Last updated: 2026-05-31

Title: All APIs must be exposed via dedicated CF Worker gateways, not directly from the core

Context: The Rust backend (finstack-rs) runs on Fly.io with a public URL (finstack-api.fly.dev). The current architecture lets the dashboard and external callers hit the Fly container directly. This exposes the container URL to the open internet, bypasses the Cloudflare edge (DDoS protection, WAF, geo routing, caching), and forces cross-cutting concerns (auth pre-flight, rate limiting, tenant routing) to live inside the Rust core rather than at the edge where they belong.

Decision: Every API surface — public REST (/v1/*), admin REST (/admin/*), MCP (POST|GET /mcp), OAuth endpoints, and inbound webhooks — must be fronted by a dedicated Cloudflare Worker gateway. The Fly container must only accept traffic from those Workers (enforced via a shared X-Gateway-Token secret header or Fly private networking). No consumer — dashboard, SDK users, Stripe, third-party integrations — may call the Fly URL directly in production.

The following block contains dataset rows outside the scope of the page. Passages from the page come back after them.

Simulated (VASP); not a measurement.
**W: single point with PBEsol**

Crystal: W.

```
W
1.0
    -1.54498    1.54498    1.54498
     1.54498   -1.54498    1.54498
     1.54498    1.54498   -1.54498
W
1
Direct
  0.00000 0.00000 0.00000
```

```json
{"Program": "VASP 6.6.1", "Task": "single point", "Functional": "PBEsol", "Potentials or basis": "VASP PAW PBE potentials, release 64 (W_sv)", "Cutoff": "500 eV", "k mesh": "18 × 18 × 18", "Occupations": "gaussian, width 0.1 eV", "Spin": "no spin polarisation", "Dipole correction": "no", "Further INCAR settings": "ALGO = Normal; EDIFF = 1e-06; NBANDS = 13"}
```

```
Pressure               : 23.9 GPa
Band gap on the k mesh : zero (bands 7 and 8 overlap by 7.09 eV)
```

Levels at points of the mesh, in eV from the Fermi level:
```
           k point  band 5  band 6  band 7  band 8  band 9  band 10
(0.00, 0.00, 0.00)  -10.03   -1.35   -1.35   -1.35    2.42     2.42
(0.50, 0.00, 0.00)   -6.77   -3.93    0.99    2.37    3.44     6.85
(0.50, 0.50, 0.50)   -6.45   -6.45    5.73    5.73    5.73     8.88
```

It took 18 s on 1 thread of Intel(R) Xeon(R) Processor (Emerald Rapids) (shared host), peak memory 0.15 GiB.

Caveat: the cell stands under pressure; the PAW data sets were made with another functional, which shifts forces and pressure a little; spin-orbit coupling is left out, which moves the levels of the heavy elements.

This applies equally to internal service-to-service APIs (e.g. the orchestration sweeper calling a primitive): internal callers must go through a Worker gateway or use Fly private networking, never the public Fly URL.

Consequences:

  • Each public API surface gets its own CF Worker (or a single multiplex gateway worker that routes by path prefix). The gateway handles TLS termination, auth header forwarding, rate limiting, and geo logic; the core stays dumb about CF-specific concepts.
  • The Fly container’s public URL becomes an internal implementation detail. It must be protected: either restrict inbound via Fly’s private network (internal address) or validate X-Gateway-Token on every request and return 403 if absent.
  • Aligns with the existing finstack-marketing Worker pattern — extends it to the API layer.
  • Stripe webhooks: Stripe calls a public URL. The gateway Worker handles HMAC pre-validation (or forwards the raw headers) before proxying to the core. The Fly container still validates Stripe-Signature — defence in depth.
  • Dashboard → backend calls: getOrProvisionApiKey() in backend-auth.ts must target the CF gateway URL, not finstack-api.fly.dev.

Rule: See RULES.md worker-gateway-only. Hard rule — no exceptions without a new ADR.

Open work: Gateway Worker(s) not yet built. Current direct-Fly calls are a known gap to resolve before Phase 6 cutover.


Title: Derive status_changed_at instead of storing it

Context: Several domain rows (payfac.sub_merchants, compliance.kyc_checks, workflow.workflow_runs) already store per-transition timestamp columns (activated_at, suspended_at, closed_at, reviewed_at, decided_at, started_at, finished_at). Operators want a single status_changed_at field to answer “how long has this row been in its current status?” without crawling event_outbox.

Decision: Don’t add a status_changed_at column. Instead, derive it at row hydration in Rust from the per-transition timestamps already on the row. Each model exposes a derive_status_changed_at(&mut self) method; service-layer row loaders call it after every SELECT. The field carries #[serde(default = "chrono::Utc::now")] so the struct stays round-trippable through JSON without forcing API consumers to supply a value they can’t influence anyway (caller-provided values are silently overwritten on the next hydration).

Consequences:

  • No migration per domain; no write-path discipline burden (no risk of a transition path forgetting to bump the column).
  • ~10ns CPU cost per hydrated row on the read path. Negligible.
  • The derivation logic is duplicated across each model’s derive_status_changed_at. Acceptable for now (3 sites, each short, each domain-shaped). If we hit 5+ identical implementations, extract a trait or proc-macro.
  • A future migration that hand-edits one of the *_at columns without going through a service-layer transition will silently flow into status_changed_at on the next read — that’s the desired behavior (the timestamps remain the source of truth).

Rule: none (judgment call applied per-domain, not a hard rule)

Sites (Rust derivation): svc-payfac::SubMerchant, svc-compliance::KycCheck, svc-workflow::WorkflowRun, svc-orchestration::OrchestrationRun (4th application — ADR-1).

Sites (SQL CASE status WHEN ... THEN ts END mirror): the same per-domain mapping appears inline in stale-list filter queries — svc-payfac::list (stale_for_secs), svc-compliance::list_stale, svc-workflow::list_stale_runs, svc-orchestration::stale_runs. These must stay in sync with the Rust derivation. Counted as one application per domain (not one per language) for the 5-site threshold: a future Rust-derive-only domain still counts, even without an SQL mirror.